Patents does not mean that inventions is useable or even work at all. In no way patents could be a proof of invention. You could literally write any garbage in patent application and if you pay patent fee, if that garbage laid out in application according patent office rules and nobody else filed same patent you will be given a patent.
It absolutely does not matter, really, how you provide energy to destroy H2O molecule bonds. If the reason of bonds destruction is cavitation, shockwave or whatever, then, you should spend at least same energy to create that cavitation, shockwave or whatever. You just add some intermediate step in energy utilisation and so add some losses on conversions. Breaking water through cavitation, shockwave or whatever initiated by electricity will be just less effective than direct electrolisys.
Theoretically, you could take some additional energy inducing some kind of, say, cold fusion in water, but there are at least two problems: at first, all LENR experiments including "classic" cold fusion show that you spend more energy to force reaction than you will get from it. Second, you need heavy water, D2O, not regular one. And heavy water is very expensive, there are no any sense to run a car on deuterium-oxygen mix because a songle trip to supermarket will cost you much more than all gas that you will burn in lifetime.
Things are not work by magic. Everything is connected and if you have to provide some energy to some process, you have to source it somewhere. If there is no any additional process that could be a source of additional energy in your device,you have to provide all of it.

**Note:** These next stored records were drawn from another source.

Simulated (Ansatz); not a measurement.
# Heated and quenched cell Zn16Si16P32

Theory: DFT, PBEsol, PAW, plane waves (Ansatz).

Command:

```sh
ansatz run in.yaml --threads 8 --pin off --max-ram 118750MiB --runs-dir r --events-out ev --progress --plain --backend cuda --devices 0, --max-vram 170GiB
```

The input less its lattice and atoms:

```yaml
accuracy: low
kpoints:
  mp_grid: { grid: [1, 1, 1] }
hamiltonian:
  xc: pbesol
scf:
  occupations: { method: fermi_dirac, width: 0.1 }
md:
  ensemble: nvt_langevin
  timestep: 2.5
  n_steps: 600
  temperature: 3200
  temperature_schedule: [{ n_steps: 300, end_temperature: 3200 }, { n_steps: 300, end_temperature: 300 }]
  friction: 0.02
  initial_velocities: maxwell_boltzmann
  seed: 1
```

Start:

I'm not a physics major but cavitation is pretty interesting nonetheless.
https://physics.stackexchange.com/questions/21598/is-there-more-energy-in-the-collapse-of-a-cavitation-bubble-than-the-energy-requ
https://pdfs.semanticscholar.org/4c17/9bb62e643957a01497672647f7804859e1a6.pdf
https://www.achrnews.com/articles/130064-patent-filed-for-invention-that-makes-steam-using-cavitation
Cavitation is interesting process, but none of claims of excess energy was reproduced. You could write anything, but unless there is independent confirmations of experiment with obvious excess energy, it is all crap.